Perhaps because of our frustration with not solving actual criminal justice problems, we have convinced ourselves that the more we can define and characterize criminal behavior the more we are actually accomplishing something.
I have to admit that I think instead of accomplishing something, we are actually wasting time and deluding ourselves.
Long ago, we did not treat domestic violence cases seriously enough. Now, anyone associated with the criminal justice system can tell you that the pendulum has swung very far in the opposite direction.
An assault and battery case is, simply, an assault and battery case. The factors surrounding the alleged assault and battery come into consideration by a jury, prosecutor and judge. Certainly, a judge is going to treat a man convicted of beating his wife more seriously than a barroom brawl that simply got out of hand. Further, we would assume that the prosecutor would as well.
But that is not good enough now. Now, domestic violence matters get a great deal of public attention and the criminal justice system, which merely put into affect laws that are passed by our political legislators. The primary concern that I have witnessed, now handling criminal cases in two states and from both sides for 20+ years is the overwhelming drive to avoid negative publicity.
Seeming proactive or “harsh” on crime gets one good publicity. Anything that would suggest the contrary gets bad publicity. It is really that simple.
And so we create for ourselves issues which our raised in my recent interview with Massachusetts Lawyers Weekly. In practice, the machinations called for by the statute at issue are meaningless in terms of any attempt of smooth protection of the population or running of the criminal justice system.
In a matter in which the domestic background of a particular assault and battery case, a prosecutor is now to, both orally and in writing, indicate that the matter of the husband hitting the wife over the head with a hammer is being prosecuted as a domestic violence incident. One would have imagined that to be obvious. We go further, however, to necessitate the judge, upon hearing that a spouse struck another spouse with a blunt instrument is being prosecuted as a domestic violence incident, to repeat that the matter is being prosecuted as a domestic violence incident.

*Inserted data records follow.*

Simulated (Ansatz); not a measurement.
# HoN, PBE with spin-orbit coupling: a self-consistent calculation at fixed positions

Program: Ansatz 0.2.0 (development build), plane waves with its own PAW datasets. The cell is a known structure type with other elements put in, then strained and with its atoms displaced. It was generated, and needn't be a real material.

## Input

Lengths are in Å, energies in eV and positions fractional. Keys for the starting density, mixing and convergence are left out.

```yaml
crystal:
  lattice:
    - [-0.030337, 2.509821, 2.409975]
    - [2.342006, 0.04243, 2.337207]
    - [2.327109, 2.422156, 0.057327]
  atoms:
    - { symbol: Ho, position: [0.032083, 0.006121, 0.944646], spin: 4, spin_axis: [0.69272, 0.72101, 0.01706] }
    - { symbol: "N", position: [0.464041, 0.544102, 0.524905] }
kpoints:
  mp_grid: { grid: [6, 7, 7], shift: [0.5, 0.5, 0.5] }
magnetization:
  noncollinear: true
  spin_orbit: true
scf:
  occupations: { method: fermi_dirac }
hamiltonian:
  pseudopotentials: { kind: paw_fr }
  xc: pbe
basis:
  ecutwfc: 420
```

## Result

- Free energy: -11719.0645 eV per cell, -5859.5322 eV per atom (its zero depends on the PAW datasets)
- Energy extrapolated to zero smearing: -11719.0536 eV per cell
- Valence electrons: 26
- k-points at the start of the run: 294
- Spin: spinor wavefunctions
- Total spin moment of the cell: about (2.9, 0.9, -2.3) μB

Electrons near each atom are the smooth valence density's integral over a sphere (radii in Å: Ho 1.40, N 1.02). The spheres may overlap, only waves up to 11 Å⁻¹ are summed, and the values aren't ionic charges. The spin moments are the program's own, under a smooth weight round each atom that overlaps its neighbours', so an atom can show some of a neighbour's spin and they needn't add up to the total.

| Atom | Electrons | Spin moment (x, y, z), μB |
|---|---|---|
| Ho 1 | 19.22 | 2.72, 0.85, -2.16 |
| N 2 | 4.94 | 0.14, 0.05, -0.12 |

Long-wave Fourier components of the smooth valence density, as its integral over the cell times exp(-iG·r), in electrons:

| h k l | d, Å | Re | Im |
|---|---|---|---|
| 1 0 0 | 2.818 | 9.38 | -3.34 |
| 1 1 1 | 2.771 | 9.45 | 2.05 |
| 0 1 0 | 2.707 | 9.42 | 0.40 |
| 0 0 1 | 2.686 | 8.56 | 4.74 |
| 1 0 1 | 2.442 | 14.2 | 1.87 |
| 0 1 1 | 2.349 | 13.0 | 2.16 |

The absurdity is underscored when one sees that this case involved a criminal charge of assaulting a family member… definitionally a domestic violence matter.
Having now spent the time and effort and achieving statement of the obvious, nothing has changed in terms of the actual matter.
What has happened, of course, is that the defendant, still presumed innocent, is entered into a new registry which labels him as an abuser before, in any way, shape or form, he has been found guilty of being one. His name is immediately entered upon a list and will only be removed if he is either found to be not guilty or there is no finding of probable cause by the grand jury. Even the dismissal of all charges will not remove his name from that registry of abusers.
In other words, the system must, in about a year, prove the defendant not to be an abuser before the name can be removed. In the meantime, he will be presumed an abuser
…Albeit still presumed innocent of all charges.
This turns out to be of little to no concern to those involved in the system because it is not likely to garner any public outcry. It is merely a defendants rights that are being sacrificed and that is interpreted as furthering the cause of justice.
This opinion does not deal with any such Constitutional issues. Further, it does not address the issue of waste of time, effort and money involved.
Instead, it concerns itself with the dissection of terminology and finds that all is well because the judge must make an “independent” finding that the prosecutor does indeed allege domestic violence.
In other words, what has been accomplished through this appeal is that essentially if the prosecutors allegations involve anything involved in the wide latitude given to call a matter “domestic”, The court will perform its judicial responsibility of understanding English and Acknowledging that the prosecutor has indeed said what the prosecutor has already argued in telling the court what the case is about.
Of course, the prosecutor has had that obligation since time immemorial.
On the other hand, I suppose one might argue that we are now somehow safer because, in the event that a prosecutor should somehow label, for example, a drug deal on the streets of Boston as a “domestic violence incident”, the judge will catch the error.
It seems to be unclear what the judge might do in such an unlikely scenario. Perhaps simply say on the record that the prosecutor is wrong about it being a domestic violence matter.
How that might affect the drug charges is anybody’s guess.